The grammar of sickness
Stay well! From a dictionary of Kamloops Chinuk Wawa that I’ve finished but haven’t yet published, here’s a very topical entry.
For all of you learners of Chinook Jargon, I’ll add a useful note after this quoted block…
(also) sip, sk, slk, sp, stk, shk [Here I’m listing the various Chinuk Pipa spellings used by the Salish 1890s Chinuk Pipa writers, because some letters of that alphabet are very similar to others.]
– adjective (attributive). upset…, sick…
wal nsaika drit klahawiam kopa iakwa kwanisim drit sik tomtom kwanisim kopa iakwa [149.003] [The bracketed numbers tell which source document, and which line of it, contain the quoted example.]
Well, we’ve been really pitiful around here, [we] kept feeling really sorry all the time over here.
– adjective (predicative). ill, hurt.
ilo ayu sik alta kokit iht tonas iaka drit stk [020.012]
Not many are ill right now, just one child is really sick.
– noun. sickness, illness.
klunas kapit ukuk sik [121.015]
I reckon this sickness is over.
A standard Chinook Jargon term. (sick Thomas 1970 :95, sik CTGR 2011:194; S. Johnson 1978:408-409 s.v. SICK has sik Le Jeune 1924:6, ‘a common English word’ p.16 and from the same region sick ‘unwell, sick, etc.’ Lindley 1862:35; sick Good 1880:26; sik Nê’luk [n.d.]; sik Le Jeune 1892:11.) Ultimately from English ‘sick’.
— in phrases.
—- adjective idiom (pred.). healthy.
alta naika tlus naika ilo sik [096.016]
Right now I’m well, I’m healthy.
Synonymous with skukum. A mention of the writer’s and/or his people’s health is customary in the shorthand letters, as is the opening naika tiki wawa kopa maika (etc.) ‘I want to talk to you’ and the closing naika nim… ‘My name is…’.
—- noun idiom. cold, flu.
kopit klaska tlap tanas= kol sik [115.010] [The equals sign in my dictionary marks a grammatical prefix, here, the Diminutive.]
They’ve just got a bit of the cold.
A standard Chinook Jargon phrase.
latit … sik [The intervening … tells you that other words can come between the elements of a given phrase.]
—- noun idiom. to have a headache.
pi klunas maika ilo drit komtaks ikta iaka= siisim ukuk pipa pi latit ayu= sik ukuk son [115.020]
And I reckon you won’t really understand what this letter says, but I have a headache today.

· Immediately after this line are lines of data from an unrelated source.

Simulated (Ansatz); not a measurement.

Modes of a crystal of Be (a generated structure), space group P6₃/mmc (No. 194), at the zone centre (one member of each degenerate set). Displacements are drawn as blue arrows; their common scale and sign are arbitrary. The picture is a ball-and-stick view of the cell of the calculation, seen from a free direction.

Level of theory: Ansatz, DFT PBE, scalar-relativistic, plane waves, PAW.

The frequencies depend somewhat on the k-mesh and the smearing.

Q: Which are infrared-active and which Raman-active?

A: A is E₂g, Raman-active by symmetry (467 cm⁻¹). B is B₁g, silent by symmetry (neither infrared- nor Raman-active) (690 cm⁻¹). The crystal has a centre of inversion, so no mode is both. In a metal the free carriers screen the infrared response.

Latit is used without a possessive pronoun to express ‘my head’ in ; in KCW possession of body parts (e.g. also lipii) can optionally be handled this way.
—- adjective (predicative). under the weather, sickly.
Kr Lshyun naika tanas= sik [070.004]
Père Le Jeune, I’m under the weather.
An expression known in standard Chinook Jargon.
—- verb (intransitive). to get sick, to fall ill.
o pus nsaika skwakum tomtom kopa stiil nsaika ilo tlaf sip kopa wakuk ilxi [065.009]
Oh, if we make up our minds for praying, we won’t get sick on this Earth (in this life).
sik (…) tomtom
—- adjective idiom (pred.) (?). upset, anxious.
pi kakwa naika sik tomtom ukuk son [083.016]
And so I’m upset today.
—- noun idiom. bad feelings.
alta naika mash ukuk sik tomtom [143.012]
Now I reject these bad feelings.
An expression known in standard Chinook Jargon; elsewhere in the region sick tum-tum ‘regret, sorrow’ Lindley 1862:36; sick-tumtum [with hyphen] ‘sorry’ Fries 1951:377.
tanas= sik tomtom
—- adjective idiom (?). disturbed, a bit upset.
naika tomtom maika tlap= tanas= sik tomtom kopa ukuk maika shikman… [087.002]
I expect you’re going to get a bit upset about this money of yours.
An expression unique to KCW.
tlap= sik tomtom
—- verb idiom (intransitive) (?). to get sad.
tilikom klaska= tlap= sik tomtom kopa ukuk tanas iaka= mimlus kopa chyuk [080.016]
The people have gotten sad about this child drowning.
Possibly an expression unique to KCW.
Regarding this last expression tlap= sik tomtom, and tlap= sik above, these are two good examples of what I call “out of control” marking of ‘becoming…; getting (to be)…’ in Chinuk Wawa.
It’s an especially strong pattern in Kamloops CW, and it contrasts with the well-known chako=.
Here’s the difference: tlap= (literally ‘catch; find’) marks something happening without you being able to cause it, and chako= (literally ‘come’) suggests that you had some influence over the event’s occurrence.
So, normally when you talk about ‘getting sick’, you say tlap= sik, because it would be strange to intentionally become ill.
And you use chako= for other kinds of occurrences, for example ‘recovering’, which is chako= skukum, because you can actually exert some effort to overcome a sickness.